Xperi Advances Its Plan for TiVo OS Smart TVs in Sharp Deal

TiVo has indicated it will enter the North American smart television set market, announcing a “multi-year, multi-million-unit agreement” with Sharp that will see sets start to ship in 2024 beginning in Europe. The move to populate the TV ecosystem with hardware running Xperi’s TiVo OS pits the company against an entrenched group of smart TV competitors that includes Amazon Fire TV, Android TV, Google TV, Roku, Samsung Tizen and LG Electronics’ webOS. Added to those is the Comcast and Charter Communications Xumo brand, and also Telly, which offers free TVs supported by ads.

After seeding the market in Europe, TiVo parent Xperi “plans to break into the North American smart TV market next year,” reports Light Reading, explaining that Xperi “has danced around the idea of expanding its smart TV initiative into North America” during recent quarterly earnings calls, and now confirms it will do so with multiple manufacturing partners.

According to Statista, Sharp is in the top 10 percent of North American TV manufacturers, albeit in the lower quadrant, but the company is a leading brand in Japan where the company is based.

The Desk reports Xperi CEO Jon Kirchner telling investors, “Sony will soon incorporate TiVo’s content and search discovery technology into their lineup of Google TV-powered television sets.”

In announcing the Sharp deal, Xperi says it plans to drive not only demand for TiVo-powered sets but television viewership in general with a “simplified, universal discovery” system that helps users find content amidst “the clutter of streaming and linear content options.”

Xperi, an American company that licenses technology IP, acquired TiVo for $109 million in July 2022. In September, Xperi said the Turkey-based Vestel would be the first company to manufacture smart TVs with the TiVo OS for the European market. Products from that agreement are expected to ship this holiday season.

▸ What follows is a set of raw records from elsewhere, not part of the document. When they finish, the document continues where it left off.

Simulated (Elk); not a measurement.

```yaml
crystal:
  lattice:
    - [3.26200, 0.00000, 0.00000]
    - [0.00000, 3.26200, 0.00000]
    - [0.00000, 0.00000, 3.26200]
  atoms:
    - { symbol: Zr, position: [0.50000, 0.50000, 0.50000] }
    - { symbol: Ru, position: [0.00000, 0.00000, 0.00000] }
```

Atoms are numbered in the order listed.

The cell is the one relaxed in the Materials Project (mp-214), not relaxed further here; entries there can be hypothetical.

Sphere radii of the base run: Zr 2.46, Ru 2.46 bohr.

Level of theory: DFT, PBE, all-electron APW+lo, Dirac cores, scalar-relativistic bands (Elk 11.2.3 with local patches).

Light Reading says “Xperi has also struck a deal with a third, yet-unnamed TV original equipment manufacturing (OEM) partner to integrate the TiVo OS.”

While Xperi’s TiVo TV initiative to date “is largely focused on retail … the company has also looked into a model in which TiVo-powered TVs could be distributed by operator partners,” writes Light Reading, explaining “that concept was originally explored by Vewd, the video software company that Xperi acquired in 2022.”